The world watched on Monday as Iranians shouted "Death to America!" in the streets of Tehran. A crowd of at least 1 million people gathered for the funeral of Revolutionary Guard Gen. Qassem Suleimani, who was killed on Jan. 3 by American forces. The angry protesters burned American flags and called for the assassination of President Trump while Suleimani's daughter, Zeinab, called for revenge.
"The families of the American soldiers ... will spend their days waiting for the death of their children," she vowed at the funeral.
Here at home, Americans are divided on the killing of the Iranian general. Democrats have criticized Trump's decision to target Suleimani, denouncing the military action as reckless. Republicans say Suleimani was a vicious war criminal who engineered the killings of thousands since he began his career in 1997 as a terrorist mastermind. Pentagon leaders say Suleimani was plotting imminent attacks before he was killed last week in a U.S. airstrike on Baghdad.
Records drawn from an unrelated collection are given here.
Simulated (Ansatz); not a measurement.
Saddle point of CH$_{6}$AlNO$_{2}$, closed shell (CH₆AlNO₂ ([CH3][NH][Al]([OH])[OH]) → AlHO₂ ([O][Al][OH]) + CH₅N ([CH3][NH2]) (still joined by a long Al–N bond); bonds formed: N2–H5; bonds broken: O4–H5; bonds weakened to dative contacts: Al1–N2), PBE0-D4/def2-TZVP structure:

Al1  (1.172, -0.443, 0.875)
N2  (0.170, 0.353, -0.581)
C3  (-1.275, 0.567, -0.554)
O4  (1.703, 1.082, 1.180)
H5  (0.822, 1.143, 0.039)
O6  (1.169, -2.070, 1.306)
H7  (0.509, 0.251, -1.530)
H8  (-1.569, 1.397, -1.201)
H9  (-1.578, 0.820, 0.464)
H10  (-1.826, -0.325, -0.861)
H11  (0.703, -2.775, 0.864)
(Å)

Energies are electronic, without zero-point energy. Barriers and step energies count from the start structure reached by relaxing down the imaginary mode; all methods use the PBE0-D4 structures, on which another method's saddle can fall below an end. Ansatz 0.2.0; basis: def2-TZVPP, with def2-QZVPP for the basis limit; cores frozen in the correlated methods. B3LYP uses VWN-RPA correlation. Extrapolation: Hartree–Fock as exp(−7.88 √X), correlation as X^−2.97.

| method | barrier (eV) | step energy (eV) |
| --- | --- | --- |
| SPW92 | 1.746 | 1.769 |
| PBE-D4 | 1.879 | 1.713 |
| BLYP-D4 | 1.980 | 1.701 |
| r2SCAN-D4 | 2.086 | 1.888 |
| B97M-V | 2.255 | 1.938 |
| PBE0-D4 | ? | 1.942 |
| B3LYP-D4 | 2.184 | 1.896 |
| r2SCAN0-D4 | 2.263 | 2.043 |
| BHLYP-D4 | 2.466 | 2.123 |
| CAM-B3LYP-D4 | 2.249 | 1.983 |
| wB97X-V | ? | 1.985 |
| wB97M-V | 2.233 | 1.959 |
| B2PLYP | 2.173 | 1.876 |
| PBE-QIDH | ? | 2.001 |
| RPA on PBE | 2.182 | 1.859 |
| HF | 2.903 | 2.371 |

So whom do we believe? I turned to Masih Alinejad, an Iranian journalist and women's rights advocate, who offered a levelheaded opinion in her article in the Washington Post on Jan. 6. "I have one piece of advice," Alinejad wrote. "Don't take what you're seeing at face value."
The truth is that we aren't getting the whole picture from the mainstream media. Here are five things you need to know about the Iranian situation:
- There is massive disapproval of the Muslim leadership inside Iran. We all saw the crowds at Monday's funeral in Tehran. But Iran doesn't want you to know that a huge protest movement has been rocking the country for years. Last November thousands marched in the streets to demand the removal of Iran's clerical rule. Reuters said Iranian security forces killed more than 1,500 people during that incident.
The regime of Iran's supreme leader, Ayatollah Ali Khamenei, works hard to keep people from thinking for themselves. After last November's protests, the government shut down the internet for five days. Many journalists and bloggers have been jailed or killed for the crime of "insulting" Khamenei. Yet in spite of threats, brave Iranians still take to the streets to call for an end to tyranny.
- Iranians living in America are celebrating the demise of Gen. Suleimani. Los Angeles is home to 300,000 Iranian-Americans—many of whom came to this country when the Shah of Iran was deposed in 1979. But you will not hear many of these new Americans defending Gen. Suleimani. Many of them rejoiced at the news of his death because they were familiar with his bloody record.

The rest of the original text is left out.